Posted: Saturday, July 13, 2013 12:00 am

When new owners enter older buildings for renovation, they expect dust and cobwebs. Maybe some garbage left over from the previous tenant. They don’t expect established bat colonies 2,000 strong, or walls and roofs filled with redwood shavings instead of modern insulation.

But Gregg Lewis, owner of the Dancing Fox Winery & Bakery, and Dean Shibler, an insurance agent in Stockton, bought the place anyway because of its perfect size and location for winemaking.

The Olde Ice House at 27 E. Locust St. received a community improvement award on Friday for all the work the owners have put into restoring it to a working building. The award was presented by Sunil Yadav, a member of the Lodi Improvement Committee, and Joseph Wood, manager of the Neighborhood Services Division.

Currently, two Lodi wineries call the place home. Jessie’s Grove, based out on Turner Road, uses the front as a tasting room and stores barrels on location. Dancing Fox Winery, based on School Street, uses the site for making wine and storage as well. The barrel room can store 1,200 barrels of wine, and the production room holds 12,000 cases of bottled wine.

The original Union Ice House was a stopping point for produce before the turn of the century. Lewis estimates it was built in the late 1880s. By the late ’20s, the building was used to freeze ice and pack shipping crates of fresh fruit.

A massive crane made of Carnegie steel hangs in what is now the barrel room. It moved large blocks and 300-pound cans of ice from where it was frozen and cut on the floor to bins of Flame Tokay grapes. Some got shaved ice, others ordered crushed ice, and some growers wanted cubes on their produce.

Railcars were iced down for long cross country shipping trips to Chicago and New York. Grapes were bought in lots by appearance, so a farmer’s livelihood depended on how well his grapes survived the trip.

The ability of Lodi shippers to get fresh fruit to distant markets turned into a successful business venture for decades at the turn of the century.

Residents of Lodi also bought ice for their households from a window on the east side of the Ice House.

Later, when Lodi began shipping more wine and less fresh fruit, the house was used by Birdseye as a packing center for frozen food.

The building was never truly abandoned, but it did become run-down and a site for some trouble. Local bands would practice in a back room, but the sessions could turn into parties of 200 or more people, said Joseph Wood. At one point, the place was used as storage by an auto mechanic, with parts and equipment strewn about.

Renovation work began in 2011, and the building reopened as a tasting room in August 2012.

The floors of the tasting room are made from the original ipe wood planks that lined the floor of the ice room. The original brick walls still stand, and are exposed on the inside of the large barrel room.

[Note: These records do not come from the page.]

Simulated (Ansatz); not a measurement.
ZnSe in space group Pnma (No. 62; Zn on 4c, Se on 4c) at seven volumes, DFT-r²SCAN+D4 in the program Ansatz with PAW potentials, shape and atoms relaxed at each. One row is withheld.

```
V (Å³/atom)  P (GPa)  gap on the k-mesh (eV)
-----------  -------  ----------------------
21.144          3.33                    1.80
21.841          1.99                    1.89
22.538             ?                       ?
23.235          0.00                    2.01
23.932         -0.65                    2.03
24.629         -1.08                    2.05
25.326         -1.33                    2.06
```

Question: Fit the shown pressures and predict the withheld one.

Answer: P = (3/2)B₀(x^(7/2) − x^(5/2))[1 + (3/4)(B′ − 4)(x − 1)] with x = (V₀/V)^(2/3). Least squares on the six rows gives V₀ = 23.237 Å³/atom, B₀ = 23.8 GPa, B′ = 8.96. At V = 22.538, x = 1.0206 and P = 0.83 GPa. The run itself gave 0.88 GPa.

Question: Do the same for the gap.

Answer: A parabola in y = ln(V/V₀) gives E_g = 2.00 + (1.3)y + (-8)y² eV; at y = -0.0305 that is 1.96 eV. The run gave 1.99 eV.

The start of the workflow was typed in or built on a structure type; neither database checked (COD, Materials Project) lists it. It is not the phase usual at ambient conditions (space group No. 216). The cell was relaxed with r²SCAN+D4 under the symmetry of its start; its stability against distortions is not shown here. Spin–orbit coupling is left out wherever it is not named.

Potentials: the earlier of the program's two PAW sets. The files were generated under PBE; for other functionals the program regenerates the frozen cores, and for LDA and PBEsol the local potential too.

The thick walls were once lined with six inches of cork oak and the interior walls were packed with redwood sawdust for insulation. The cork has been removed, save for a small sample above a doorway leading into the barrel room. Nearly all the redwood shavings remain, because of the mess it made when Lewis cut into the wall.

“It got everywhere. We decided we liked the walls as they were,” he said.

The front of the house — now the tasting room — was essentially a bat cave. A tile roof covered the room, topped with 12 inches of sawdust for insulation. A colony of 2,000 bats called the place home on their migration route each year. Workers had to wait until the bats flew out in an energetic stream, then screen up and block off their former home.

The main challenge was in bringing the 130-year-old building up to modern building codes.

“Making the place (compliant with the Americans with Disabilities Act) was costly. That’s making it pretty hard to do business in California,” Lewis said.

Shibler had a more visual understanding of the work.

“It was like peeling an onion. Layers and years of work to uncover and undo,” he said.

Despite the dust and bats, both owners say the place is worth it. It’s got good truck access on Main Street, and the size was right for expansive winemaking needs. Plus, the building’s past life as an ice house makes for great climate control for wine in storage.

“It’s a great location, close to the Dancing Fox, so I can go back and forth all day,” said Lewis.